But this year’s E3 might show us what the near future may hold. Oculus is preparing to show off Stormland, a new open-world virtual reality game that looks like it could be an immersive version of a Zelda game, but with robots. Although details are still quite thin, it looks like exactly the sort of game many had hoped for when VR systems were first announced. It’s a regular video game, except instead of experiencing it on a screen, it’s all around you.

Others are expected to announce similarly in-depth titles. Bethesda Softworks, the company behind massively popular games like the Fallout and Elder Scrolls series, announced two new VR games June 10, including a VR rendition of the original first-person shooting game that kicked off an entire gaming genreWolfenstein. 

It’s often the case that one truly amazing game can spur game console sales. The original Halo game helped turn Microsoft’s Xbox into a gaming powerhouse; Wii Sports made the Nintendo Wii one of the most popular consoles of all time, and the new Zelda game has made the Nintendo Switch a success.

Whether or not a game announced at E3 finally spurs the VR gaming revolution, analysts are predicting a boom soon. Researchers at PwC are expecting VR to be a $7 billion industry by 2022, and that there will be as many active headsets in the US as there currently are Netflix accounts—around 55 million. (Right now, estimates suggest about 1 million headsets are being sold per quarter globally.)

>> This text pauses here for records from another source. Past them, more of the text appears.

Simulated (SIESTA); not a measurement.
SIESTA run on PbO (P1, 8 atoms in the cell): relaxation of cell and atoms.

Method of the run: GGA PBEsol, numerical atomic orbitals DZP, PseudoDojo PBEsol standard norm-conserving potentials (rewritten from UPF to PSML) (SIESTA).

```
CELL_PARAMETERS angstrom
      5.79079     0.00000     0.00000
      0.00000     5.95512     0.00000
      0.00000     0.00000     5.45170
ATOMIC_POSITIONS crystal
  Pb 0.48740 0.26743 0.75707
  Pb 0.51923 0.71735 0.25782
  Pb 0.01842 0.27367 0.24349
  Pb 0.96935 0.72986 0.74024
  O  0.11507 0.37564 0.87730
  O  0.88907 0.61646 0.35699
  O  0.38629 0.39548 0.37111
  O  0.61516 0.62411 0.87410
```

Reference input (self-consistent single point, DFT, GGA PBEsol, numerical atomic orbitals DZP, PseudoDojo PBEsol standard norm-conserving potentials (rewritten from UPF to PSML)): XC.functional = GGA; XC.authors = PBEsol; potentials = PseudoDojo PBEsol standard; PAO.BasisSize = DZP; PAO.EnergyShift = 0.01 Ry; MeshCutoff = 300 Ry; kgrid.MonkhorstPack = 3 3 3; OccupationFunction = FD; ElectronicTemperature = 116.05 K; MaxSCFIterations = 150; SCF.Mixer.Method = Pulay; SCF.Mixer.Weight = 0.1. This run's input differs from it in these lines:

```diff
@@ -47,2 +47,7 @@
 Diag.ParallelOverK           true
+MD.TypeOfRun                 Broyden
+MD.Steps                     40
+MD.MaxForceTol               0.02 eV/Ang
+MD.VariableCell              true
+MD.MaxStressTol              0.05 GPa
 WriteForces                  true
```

But it seems unlikely that today’s headsets will be the ones we’re using for tomorrow’s games—the technology just isn’t quite there. A game like Stormland will require a power processor and graphics card, well beyond what’s in the wireless systems of 2018. But if users are stuck connected to PCs like that, it will limit how fun they can be: the illusion of an immersive world falls apart really quickly when you trip over a cable and yank your headset off your face.